The repository will be executed by the the Nuclear Regulatory Authority (CNEN – Comissào National de Energia Nuclear – National Nuclear Energy Commission). It is a key component of the Nuclear and Environmental Technology Centre (Centena – Centro Tecnológico Nuclear e Ambiental) project. The centre will not only not only provide permanent storage for radioactive waste but also include support buildings for operational activities and facilities for research and technological development. The centre will also offer specialised training.
Currently, radioactive waste generated by the Almirante Alvaro Alberto NPP, which brings together the Angra 1 and Angra 2 plants, is stored in warehouses near the plants. This material, which includes contaminated tools and uniforms, is isolated in steel barrels and small containers before being transported to the Waste Management Centre (CGR – Centro de Gerenciamento de Residuos), a complex comprising three warehouses. Currently, it has the capacity to receive additional material until 2030.
Nuclear utility Eletronuclear said that if CNEN has not developed a solution by 2028, the company will seek an alternative on the NPP site either by building another facility or finding new storage technology.
The Centena facility will operate for 60 years and undergo monitoring for an additional 300 years after its closure. Clédola Cássia Oliveira de Tello, the technical coordinator of the Centena Project, explained that the facility will undergo several licensing phases before becoming operational. “The first phase relates to the site, the second to construction, and the final phase to operation,” she stated. The exact location of the Centena facility has not yet been announced. “Currently, the projected start of operations is late 2028 to early 2029,” de Tello said.
Segregation, characterisation, and treatment of radioactive waste is the responsibility of the waste-generating facility as is transportation to Centena. Upon arrival at Centena, documentation will be checked, and initial acceptance tests conducted. The consignment will then be directed to temporary storage, and a sample of the packages sent for radiochemical analyses. For disposal, the waste package will be placed in concrete containers according to a predetermined cargo composition. These containers will be filled with mortar and placed in the disposal modules.
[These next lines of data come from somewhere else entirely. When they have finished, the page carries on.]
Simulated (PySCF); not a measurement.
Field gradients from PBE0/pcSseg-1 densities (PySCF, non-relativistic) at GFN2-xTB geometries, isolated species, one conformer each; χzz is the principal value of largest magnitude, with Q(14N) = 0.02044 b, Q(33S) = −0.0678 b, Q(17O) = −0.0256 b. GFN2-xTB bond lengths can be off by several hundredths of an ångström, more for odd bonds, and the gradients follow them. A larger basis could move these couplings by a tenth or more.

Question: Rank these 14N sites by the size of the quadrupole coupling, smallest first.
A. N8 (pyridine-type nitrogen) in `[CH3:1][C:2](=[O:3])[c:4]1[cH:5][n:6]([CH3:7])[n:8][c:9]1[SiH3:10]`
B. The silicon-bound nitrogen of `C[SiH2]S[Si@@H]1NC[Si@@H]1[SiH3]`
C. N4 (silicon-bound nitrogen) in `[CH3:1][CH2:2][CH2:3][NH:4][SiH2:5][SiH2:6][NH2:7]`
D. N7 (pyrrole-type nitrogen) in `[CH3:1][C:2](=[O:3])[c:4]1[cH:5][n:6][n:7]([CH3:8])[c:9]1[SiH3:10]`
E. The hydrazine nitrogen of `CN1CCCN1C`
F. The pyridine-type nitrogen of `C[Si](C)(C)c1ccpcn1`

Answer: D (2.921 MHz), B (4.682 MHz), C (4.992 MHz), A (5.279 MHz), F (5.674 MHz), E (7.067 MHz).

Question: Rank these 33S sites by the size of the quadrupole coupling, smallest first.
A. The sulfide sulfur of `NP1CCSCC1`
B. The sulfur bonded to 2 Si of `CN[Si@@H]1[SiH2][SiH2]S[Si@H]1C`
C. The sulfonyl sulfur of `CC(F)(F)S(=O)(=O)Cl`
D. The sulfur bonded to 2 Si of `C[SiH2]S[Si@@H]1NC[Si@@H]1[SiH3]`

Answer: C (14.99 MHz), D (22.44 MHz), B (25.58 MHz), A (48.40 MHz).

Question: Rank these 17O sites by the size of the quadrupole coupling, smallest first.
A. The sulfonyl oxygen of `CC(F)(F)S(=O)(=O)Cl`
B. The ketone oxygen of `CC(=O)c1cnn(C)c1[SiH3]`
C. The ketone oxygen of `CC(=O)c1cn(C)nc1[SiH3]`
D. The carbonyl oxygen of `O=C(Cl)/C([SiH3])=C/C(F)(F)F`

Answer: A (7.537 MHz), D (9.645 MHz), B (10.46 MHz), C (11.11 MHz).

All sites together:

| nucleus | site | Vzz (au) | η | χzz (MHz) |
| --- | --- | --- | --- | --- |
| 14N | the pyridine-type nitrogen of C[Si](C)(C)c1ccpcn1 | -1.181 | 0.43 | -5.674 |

Finally, when the module capacity is complete, the module will be sealed with mortar and a slab, in line with the multi-barrier concept. The successive barriers ensure sufficient isolation of the waste from the environment and limit potential releases of radioactive materials in the event of a failure or combinations of failures. The engineering barriers are designed to provide the complete confinement of the radionuclides present in the waste for hundreds of years.